How I want to use pip with PyPy to install third party programs
After seeing PyPy run a moderate program faster than CPython, I wondered how easy it would be to use
PyPy to run pyls (which I use
for LSP-based editing for Python in GNU Emacs),
since pyls is reasonably big and probably reasonably CPU intensive.

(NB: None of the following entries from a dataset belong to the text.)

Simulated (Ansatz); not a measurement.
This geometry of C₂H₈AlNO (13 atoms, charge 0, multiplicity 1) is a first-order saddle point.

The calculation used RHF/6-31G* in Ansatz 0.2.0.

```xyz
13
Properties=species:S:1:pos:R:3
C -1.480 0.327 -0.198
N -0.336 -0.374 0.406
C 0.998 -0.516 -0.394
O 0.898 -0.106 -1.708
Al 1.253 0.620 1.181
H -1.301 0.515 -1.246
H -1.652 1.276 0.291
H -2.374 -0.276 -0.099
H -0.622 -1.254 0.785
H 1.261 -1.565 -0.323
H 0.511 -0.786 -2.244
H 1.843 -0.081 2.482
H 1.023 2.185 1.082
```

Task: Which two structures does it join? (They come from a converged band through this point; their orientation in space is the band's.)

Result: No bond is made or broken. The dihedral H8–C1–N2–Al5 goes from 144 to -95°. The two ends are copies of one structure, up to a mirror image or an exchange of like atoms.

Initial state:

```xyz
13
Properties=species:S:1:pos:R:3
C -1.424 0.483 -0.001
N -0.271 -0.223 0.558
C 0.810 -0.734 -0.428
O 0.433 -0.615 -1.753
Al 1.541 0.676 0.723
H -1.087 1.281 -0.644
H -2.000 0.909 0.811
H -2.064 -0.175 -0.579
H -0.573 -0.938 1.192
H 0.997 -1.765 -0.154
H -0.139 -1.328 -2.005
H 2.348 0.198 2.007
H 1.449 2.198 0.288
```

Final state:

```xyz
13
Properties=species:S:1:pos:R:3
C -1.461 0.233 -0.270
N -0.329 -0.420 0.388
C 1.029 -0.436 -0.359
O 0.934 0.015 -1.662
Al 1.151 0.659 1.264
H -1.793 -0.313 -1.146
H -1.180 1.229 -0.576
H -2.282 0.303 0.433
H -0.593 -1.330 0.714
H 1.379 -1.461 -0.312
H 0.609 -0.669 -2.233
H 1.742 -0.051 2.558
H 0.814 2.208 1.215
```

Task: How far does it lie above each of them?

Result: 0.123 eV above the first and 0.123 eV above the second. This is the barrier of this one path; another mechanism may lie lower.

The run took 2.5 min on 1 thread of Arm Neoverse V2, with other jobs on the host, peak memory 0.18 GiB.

Pyls is a third party program that's not packaged by Ubuntu but
which is available through PyPI, so normally
I install it with 'pip3 install --user ...
' so that it goes in
$HOME/.local/bin
.
I'll start with my conclusion: for PyPy, I want to use a virtualenv to install and manage third party programs (at least for the version and setup of PyPy that Ubuntu packages). I'm not normally much of a fan of virtualenvs for various reasons and I'd avoid them here if I could, but using a virtualenv is less annoyance and more likely to succeed than trying to get a pip for PyPy to coexist with pip for CPython. Perhaps you can make it work with enough sweat, but it's a lot easier to shrug, make a virtualenv or two, and accept 30 MBytes of overhead per virtualenv.
You definitely want one virtualenv for PyPy 2 and a second one for PyPy 3. I think you can put all of the third party commands you want into the single virtualenv rather than having to have one virtualenv for pyls, one for YAPF, and so on. To set up my virtualenvs using the Ubuntu version of PyPy, I followed the PyPy documentation for this:
virtualenv -p /usr/bin/pypy3 $HOME/lib/pypy3-env virtualenv -p /usr/bin/pypy $HOME/lib/pypy2-env
The Ubuntu packaged version of virtualenv
is a Python 3 program,
but it still works to set up a Python 2 PyPy virtualenv. This is
probably routine to people who're familiar with it, but I'm not.
Once your virtualenvs are set up, you can start installing things with the virtualenv's pip as usual:
$HOME/lib/pypy3-env/bin/pip install python-language-server
(For pyls, you'll need the PyPy development packages to be installed. On Ubuntu 20.04 these are pypy-dev and pypy3-dev.)
You don't need to activate the virtualenv to run commands from it;
as I found out earlier, virtual environments transparently add
themselves to sys.path
. I'm not sure what
maintenance you'll need to do to a virtualenv when PyPy changes
versions (or changes what version of Python 3 it claims to be).
I'll probably get to find out someday.
Even if your system version of Python 2 doesn't package and supply pip (Fedora now doesn't ship it), your virtualenv appears to magically get it and it works. I don't quite know how this works (although I'm sure I could find out if I dug into it), but I'm happy with the result since it's quite convenient.
(Our Ubuntu 18.04 machines have no standard package for PyPy 3, but that's another issue. Perhaps we'll be able to switch our user login machines over to 20.04 this summer.)